Good News for Crypto- CFTC to Take “Do No Harm” Approach on Cryptocurrency

in #crypto6 years ago

Christopher Giancarlo.png

The chairman of the U.S. Commodity Futures Trading Commission (CFTC) has spoken of the need for balance and a "do no harm" approach when regulating cryptocurrencies. 'Do no harm' was unquestionably the right approach to development of the Internet. Similarly, I believe that 'do no harm' is the right overarching approach for distributed ledger technology, with the proper balance of sound policy, regulatory oversight and private sector innovation, new technologies will allow American markets to evolve in responsible ways and continue to grow our economy and increase prosperity.

As governments and regulatory agencies around the world threaten regulation to limit cryptocurrencies, the heads of the two biggest trading venues in the United States maintained a largely conciliatory posture towards them.

In their Congressional testimonies to discuss cryptocurrency regulation, SEC Chairman Jay Clayton and CFTC head Christopher Giancarlo. Both came out in favor of cryptocurrencies and highlighted their efforts to curtail fraud and scams in the ecosystem.

“We owe it to this new generation to respect their interest in this new technology with a thoughtful regulatory approach,” said CFTC’s Christopher Giancarlo.

Both agencies have cracked down on several cases where investors have been scammed or were offered incomplete information prior to investment. A critical testimony of cryptocurrency markets would have further roiled the crypto markets, which have already shed 35.6% of their market capitalization in the last week on the back of negative regulation news from China, South Korea, and India. At 17:02 UTC, the price of a single bitcoin was $7,021.74, up 2.61% from 24 hours ago.

Giancarlo said bitcoin has the characteristics of both a commodity and a security. But that is a non-issue for the CFTC currently because it does not have regulatory power over cash markets for cryptocurrencies. Instead, the agency is focused on enforcement action in cryptocurrency markets.

“Individually and collectively, we (government agencies) are understanding our authority and this technology,” said Giancarlo. He also pointed to the agency’s Virtual Currency Enforcement Taskforce, which policies virtual currencies and pump-and-dump schemes.

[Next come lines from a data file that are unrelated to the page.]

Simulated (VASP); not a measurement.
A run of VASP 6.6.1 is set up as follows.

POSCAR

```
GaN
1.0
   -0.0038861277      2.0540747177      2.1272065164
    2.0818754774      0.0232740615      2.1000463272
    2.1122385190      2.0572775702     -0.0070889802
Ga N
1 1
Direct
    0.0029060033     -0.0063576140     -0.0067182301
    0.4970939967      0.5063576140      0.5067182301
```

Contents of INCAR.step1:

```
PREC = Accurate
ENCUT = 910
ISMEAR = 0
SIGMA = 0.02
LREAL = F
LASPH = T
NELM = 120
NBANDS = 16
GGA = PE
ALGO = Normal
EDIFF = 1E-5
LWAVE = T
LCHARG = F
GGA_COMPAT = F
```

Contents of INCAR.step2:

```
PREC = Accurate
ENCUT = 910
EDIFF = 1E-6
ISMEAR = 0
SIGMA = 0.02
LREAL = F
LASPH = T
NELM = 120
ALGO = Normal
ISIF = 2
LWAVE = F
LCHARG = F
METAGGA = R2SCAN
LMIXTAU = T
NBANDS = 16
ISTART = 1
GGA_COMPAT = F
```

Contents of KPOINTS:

SEC Chairman Clayton also highlighted the SEC’s cryptocurrency working group, which consists of a combination of economists and technologists, to predict the future directions of digital currencies. In the past, he has cautioned investors about the pitfalls of investing in initial coin offerings (ICOs). “If people are getting ripped off, that presents reputational and systemic risk,” Clayton said today. According to him, his warning about the liabilities regarding celebrity endorsement of ICOs has “tamped down” ICO promotions by stars.
Clayton was blunt in his answer to the question of why prices are volatile: "I don’t really know what’s driving volatility in bitcoin and cryptocurrencies," he said, going on to remark:
"[Cryptocurrencies are] not correlated with sovereign currencies, so it must be something different than what would move the dollar. But that's one of the issues before us – there does appear to be a lot of volatility compared to the medium they are supposed to be replacing.”